Some swashbuckling entrepreneurs provoke admiration, controversy and fascination in equal measure.
Aubrey McClendon, who died this month, was a prime example of the buccaneering breed. He gambled big in the oil business — and lost — but in the process he “changed the world”, as his Bloomberg obituary states.
McClendon started his career as a “landman”, signing leases for oil drillers in Oklahoma. He founded Chesapeake Energy at the age of 29 and was an early proponent of hydraulic fracturing — fracking — techniques to extract hydrocarbons. His business became perhaps the largest shale oil and gas company in America during the next 25 years, at one point amassing leases over 16m acres. At its peak in July 2008 Chesapeake was valued at $37bn, and it remains the second-largest US natural gas producer.
Undeniably McClendon helped to transform the energy industry. He also broke the rules and took enormous risks. His company’s share price crashed during the financial crisis, and he was forced to sell his shares because of margin calls. He had personally borrowed more than $1bn against his 6% holding to buy stakes of up to 2.5% in the wells Chesapeake drilled. After a corporate governance scandal at the company in 2013, he was forced out.
He immediately started a new business called American Energy Partners, and raised $10bn to keep drilling. But the collapse of the oil price in 2014 was a hammer blow, and last year he was no longer in charge of this business either. Then the US anti-trust authorities filed criminal charges against him on March 1, the day before he died in a car crash. They alleged he had colluded with rivals in rigging bids for oil leases. His death is unexplained — some suggest it may have been suicide.

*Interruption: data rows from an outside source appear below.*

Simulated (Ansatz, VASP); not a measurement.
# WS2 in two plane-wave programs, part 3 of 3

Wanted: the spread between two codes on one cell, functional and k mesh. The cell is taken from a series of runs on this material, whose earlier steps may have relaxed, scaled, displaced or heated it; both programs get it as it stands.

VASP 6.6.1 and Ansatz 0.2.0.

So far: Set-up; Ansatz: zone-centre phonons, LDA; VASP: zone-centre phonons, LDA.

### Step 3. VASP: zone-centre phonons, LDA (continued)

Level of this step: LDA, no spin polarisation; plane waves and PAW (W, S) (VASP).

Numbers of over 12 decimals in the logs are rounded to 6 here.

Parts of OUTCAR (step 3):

The rise and fall of McClendon reminds me of a tragic fable about a wildly ambitious hero who never knew when to stop. Yet his life trajectory echoes that of other great innovators who overreached themselves and fell from grace. Harry Selfridge was one of Britain’s greatest retailers. He pioneered the idea of shopping as theatre and is credited with inventing the phrase “the customer is always right”. At 50, flush with cash from selling his Chicago department store, he arrived in London and bought a prime site in Oxford Street. His shopping palace opened in 1909.
Selfridges was the first store to have restaurants and a hairdresser, and cosmetics displayed at the front of the shop. His ideas were revolutionary and very successful. He continued to push boundaries and in 1925 held the first public demonstration of the television. But while he was a retailing genius, he was also addicted to fast women. Despite being married, he had numerous affairs and spoilt his lovers in a madly generous fashion.
Late in life he became transfixed by Jenny Dolly, a dancer. He was 69 and she was 33. He squandered a fortune on pursuing her, paying her gambling debts and buying her a chateau and jewels. In 1939 he was ousted from Selfridges by the board — he owed the company and the Inland Revenue vast sums. He died penniless in a rented flat in 1947, but his creation lives on to this day.
Another figure who bet big and lost — but changed London profoundly — was Paul Reichmann, the Canadian property developer behind Canary Wharf.
His business, Olympia & York, became the biggest property company in the world in the 1980s and his family the seventh richest. But by 1992 it had gone bust, sunk by $20bn of debt and a savage recession. By then he had already bought a Docklands wasteland and started building skyscrapers there. It was a few years before the project really took off, but by 1999 the company was attractive enough to go public. Reichmann was no longer in charge, but he had reacquired a stake in the business.
All three entrepreneurs had huge dreams and bet everything on them. Their hunger to succeed exceeded their abilities, yet communities would be poorer without their bold vision.
Perhaps something in each of their personalities meant they were always doomed to overextend themselves. Yet their audacious, even superhuman projects would never have come to fruition without their overweening desires.
The essayist Thomas Carlyle wrote that “the history of the world is but the biography of great men”. This applies not just in politics but in business too. Not everyone would agree that characters such as McClendon, Selfridge and Reichmann were heroes, yet they each changed the world in important ways.
Critics would argue that they were merely products of their time, not shaping events but slaves to external circumstances. I prefer the idea that individuals do matter and that, for all their flaws, these extraordinary individuals were prime examples of the abiding importance of larger-than-life entrepreneurs.
Even when such risk takers gamble and lose personally, society as a whole can win.